Instead of simply improving upon classic pecan pie, we decided to develop the pecan pie of our dreams. We passed on the traditional crust and gloopy, syrupy filling. Think: brown-butter sea salt shortbread filled with decadent double cream, topped with plenty of lightly-candied pecans.
An ingredient note here: Double cream, or clotted cream, is more decadent (richer, higher fat content) than regular whipped cream and far more stable in this recipe than whipped cream would be. If you use regular whipped cream, it’s best if your crowd eats the whole pie in one sitting since the cream will lose its air after about three hours. Devon of England, sold in jars in many gourmet shops in our region as Devon Cream, is my go-to, but you can order double cream online. You might even find double cream at a great local farm, if you’re lucky.
— Faith Middleton
- 8 tablespoons butter at room temperature
- 6 tablespoons sugar
- 2 teaspoons kosher salt
- 2 tablespoons lemon zest (from one lemon)
- 2 cups flour
- 2 egg yolks large
- 2 cups pecans whole, large
- 4 tablespoons butter
- 3 tablespoons light brown sugar
- 1/2 teaspoon kosher salt
- 2 1/2 cups clotted cream (or double cream)
- 1 tablespoon confectioners' sugar (or to taste)
- 1/4 teaspoon vanilla
- Preheat the oven to 375 degrees. In a large mixing bowl add 6 tablespoons of the butter (reserving 2 tablespoons for making brown butter) the sugar, salt, lemon zest, flour and egg yolks.
- Heat a small pan over high heat for 1 minute, add the reserved 2 tablespoons of butter and cook until the butter turns a rich brown color and develops a nutty aroma. Add the brown butter to the bowl and mix together until you have a crumbly dough.
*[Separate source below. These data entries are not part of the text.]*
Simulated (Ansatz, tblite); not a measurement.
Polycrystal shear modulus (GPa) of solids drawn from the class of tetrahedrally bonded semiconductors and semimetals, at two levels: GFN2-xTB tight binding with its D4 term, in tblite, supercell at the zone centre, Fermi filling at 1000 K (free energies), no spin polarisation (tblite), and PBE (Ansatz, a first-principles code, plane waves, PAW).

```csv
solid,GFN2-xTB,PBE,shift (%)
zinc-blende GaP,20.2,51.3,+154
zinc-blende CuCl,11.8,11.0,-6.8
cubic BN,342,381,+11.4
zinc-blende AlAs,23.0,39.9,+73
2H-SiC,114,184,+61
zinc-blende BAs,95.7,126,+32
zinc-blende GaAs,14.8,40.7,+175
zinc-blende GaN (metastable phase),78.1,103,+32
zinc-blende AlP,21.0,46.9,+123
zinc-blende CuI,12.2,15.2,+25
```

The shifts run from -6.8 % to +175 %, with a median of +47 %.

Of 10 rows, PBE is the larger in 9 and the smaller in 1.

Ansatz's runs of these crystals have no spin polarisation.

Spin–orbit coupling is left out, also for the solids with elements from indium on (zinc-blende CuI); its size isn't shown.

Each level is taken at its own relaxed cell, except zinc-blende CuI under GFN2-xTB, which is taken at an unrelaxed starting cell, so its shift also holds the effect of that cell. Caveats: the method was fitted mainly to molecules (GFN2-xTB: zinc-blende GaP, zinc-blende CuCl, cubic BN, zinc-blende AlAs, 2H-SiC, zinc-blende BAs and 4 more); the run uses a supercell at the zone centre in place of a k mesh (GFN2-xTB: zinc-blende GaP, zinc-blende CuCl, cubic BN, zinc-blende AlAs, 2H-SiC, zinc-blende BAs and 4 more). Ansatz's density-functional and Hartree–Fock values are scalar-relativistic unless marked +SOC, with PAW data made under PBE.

- Now, take a pie dish or tart pan and press the dough on to the bottom and up the side so you have an even cookie crust. Place in the preheated oven and bake for about 25 minutes or until light browned. Remove from oven a let cool completely.
- Place the butter, sugar, and salt in a medium-sized sauce pan and place over medium-high heat. Cook until butter and sugar are melted. Add the nuts and lower the heat to medium- low. Cook for 5-7 minutes, stirring constantly. Remove from pan onto a lined sheet pan and let cool fully. Break apart any nuts that may have stuck together and set aside.
- Once the shortbread and candied pecans are completely cool, fill the shortbread crust with cream and top with the pecans.
Oh, and if you're a chocolate-lover, I recommend serving it on the side, not in the recipe, where it competes with the seductive salty-sweet rhythm in the brown-butter shortbread. A plate of truffles on the table is always a good way to go.